Caerleon was known as Isca in Roman times and was founded in AD 75. (There is a small town Risca in the Ebbw Valley a few miles north of Newport, which may have got its name from this Roman settlement.) The excavated remains of the Roman fortress are one of three legionary fortresses in Britain. Now there is more archaeological evidence to suggest that Isca was in fact a port town on the banks of the Usk. The town was only discovered in 2011 by accident, by students using geophysical equipment in the fields surrounding the fortress. The town is situated between the fortress and the banks of the River Usk.
Archaeologists have found a harbour and wharves, on the Usk and so it seems that Isca (modern-day Caerleon) was much more important in the Roman Empire than had previously been imagined. It could have connected Wales with the Bay of Biscay and the Mediterranean, so it must have been important for trade and for ensuring the legionaries were well supplied.
There are a number of places of interest to visit such as the amphitheatre which could seat the entire Roman legion which was stationed at Isca. It would have held around 6,000 soldiers of the Second Augustan Legion. The National Roman Legion Museum houses many artifacts which were discovered during the many digs which have been undertaken in the area, and my particular favourite museum is the Roman Baths Museum, which shows how the baths were originally used.
It has been suggested that Caerleon was the site of King Arthur’s Camelot, although there are other sites in Britain (Tintagel for one) which also lay claim to being ancient Camelot. It has been visited because of its Roman remains throughout history, and in mediaeval times was visited by Gerald of Wales, perhaps in 1188, when he was recruiting soldiers for the Third Crusade (1189-1192).
The Domesday Book (1086) records that there was a castle at Caerleon, but that was probably a simple wooden tower on a fortified mound – a motte and bailey castle. Of course, it is also possible that it was built partly, at least with stone from the Roman ruins. It was also listed in 830 AD by Nennius as Cair Lion, one of Britain’s 33 cities at that time.
There are reenactments of Roman battles in summer and hands-on experiences for kids all year-round, so this makes it a very interesting and entertaining family day out.

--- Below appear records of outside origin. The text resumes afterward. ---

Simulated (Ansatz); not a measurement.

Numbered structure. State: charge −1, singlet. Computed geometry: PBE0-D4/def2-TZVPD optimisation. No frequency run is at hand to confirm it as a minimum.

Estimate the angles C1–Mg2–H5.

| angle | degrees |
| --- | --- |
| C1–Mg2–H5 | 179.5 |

The modern town of Caerleon is a sleepy place during the day, but it has good restaurants including The Priory and the Hanbury Arms, both within easy access of the archaeological sites. For souvenirs, go to the Ffwrwm courtyard and if you need to after the morning’s excursions and exertion, have some refreshments there. There is also an art gallery in the town which mounts exhibitions of the works of local artists.